Choose any year in the last 10 that Keenan has coached in the NHL, and he has made that speech. That day, he was talking about his Blues, but he said the same thing last year about the Rangers. And he said it about the Chicago Blackhawks and, before that, the Philadelphia Flyers.
Keenan has his ways.
He flatters the stars, prods the underachievers, drives players harder than they are used to being driven and gets them into top shape.
He challenges his bosses, exasperating them with his insistence on doing things his way.
But mostly, he wins.
Keenan, 45, took the Flyers to the finals twice and the Blackhawks once before he led the Rangers to the Stanley Cup last spring, their first since 1940. They might have won to spite him, but win they did.

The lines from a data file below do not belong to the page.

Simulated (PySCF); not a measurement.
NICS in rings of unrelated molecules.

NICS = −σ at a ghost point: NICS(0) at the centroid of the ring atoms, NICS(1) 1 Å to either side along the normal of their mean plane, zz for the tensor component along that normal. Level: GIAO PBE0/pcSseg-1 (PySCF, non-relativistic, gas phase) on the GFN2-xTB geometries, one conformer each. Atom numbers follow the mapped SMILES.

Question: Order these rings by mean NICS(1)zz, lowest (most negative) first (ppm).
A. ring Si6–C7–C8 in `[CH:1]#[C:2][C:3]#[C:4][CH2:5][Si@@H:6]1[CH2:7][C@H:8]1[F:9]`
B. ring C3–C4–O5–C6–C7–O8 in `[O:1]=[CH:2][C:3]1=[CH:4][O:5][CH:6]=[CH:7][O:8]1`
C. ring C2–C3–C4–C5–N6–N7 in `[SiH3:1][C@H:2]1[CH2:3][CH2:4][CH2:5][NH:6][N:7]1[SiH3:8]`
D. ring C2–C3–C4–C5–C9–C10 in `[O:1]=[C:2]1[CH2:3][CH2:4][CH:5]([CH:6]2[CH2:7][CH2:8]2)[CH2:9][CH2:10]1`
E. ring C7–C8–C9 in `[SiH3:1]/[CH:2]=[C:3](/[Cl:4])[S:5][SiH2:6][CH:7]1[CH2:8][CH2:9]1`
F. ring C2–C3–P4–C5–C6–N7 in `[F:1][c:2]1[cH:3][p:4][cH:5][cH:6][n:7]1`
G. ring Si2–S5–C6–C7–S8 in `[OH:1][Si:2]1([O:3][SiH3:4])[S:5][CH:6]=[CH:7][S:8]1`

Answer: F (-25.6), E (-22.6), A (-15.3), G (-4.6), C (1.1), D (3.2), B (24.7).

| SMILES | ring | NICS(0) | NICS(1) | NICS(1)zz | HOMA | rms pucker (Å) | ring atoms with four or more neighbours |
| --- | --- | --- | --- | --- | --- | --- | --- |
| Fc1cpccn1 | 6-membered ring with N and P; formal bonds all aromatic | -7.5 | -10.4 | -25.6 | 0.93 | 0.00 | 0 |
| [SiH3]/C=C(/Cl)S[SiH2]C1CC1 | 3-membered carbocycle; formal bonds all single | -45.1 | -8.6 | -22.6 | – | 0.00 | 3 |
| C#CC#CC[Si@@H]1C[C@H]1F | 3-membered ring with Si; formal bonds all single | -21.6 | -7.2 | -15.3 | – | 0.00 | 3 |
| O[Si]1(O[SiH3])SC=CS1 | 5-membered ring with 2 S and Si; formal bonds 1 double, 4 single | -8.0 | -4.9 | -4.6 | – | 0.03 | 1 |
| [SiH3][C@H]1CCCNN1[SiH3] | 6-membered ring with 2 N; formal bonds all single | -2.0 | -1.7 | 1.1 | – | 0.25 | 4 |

And now, Keenan has the Blues in second place in the Central Division, again after bruising player egos and clashing with his bosses.
“In this profession, we’re judged on how we do in the playoffs,” said St. Louis assistant Ted Sator, who worked with Keenan in Philadelphia. “With Mike, there’s not a lot of gray. There’s black and white. And there’s one direction he steers his team--toward getting ready for the playoffs.”
That’s why the Rangers hired him. They had missed the playoffs in 1992-93, and he had been fired by the Blackhawks. The Rangers needed a coach who could handle stars and were willing to overlook his autocratic manner.
“I knew what potentially he could do when we hired him, good and bad,” Ranger General Manager Neil Smith said. “I was warned about him by many people. But those were drastic times, and that calls for drastic measures.”
It turned out to be a nerve-racking, tumultuous ride. Keenan benched key players, such as defensemen James Patrick and Brian Leetch, to emphasize that they needed to work to stay in the lineup. He stroked star center Mark Messier and pushed other players.
But it all worked. The Rangers won the Cup and Leetch was voted the most valuable player in the playoffs.
“It’s not all psychological ploys,” said St. Louis forward Greg Gilbert, who played for Keenan in Chicago and New York. “He sets it up as challenges and he sees how guys respond. If he has to rip you on your backside, he’ll do it, and I respect that. I’d rather have somebody yelling at me, telling what I’m doing wrong, than letting things go. But some people react differently.”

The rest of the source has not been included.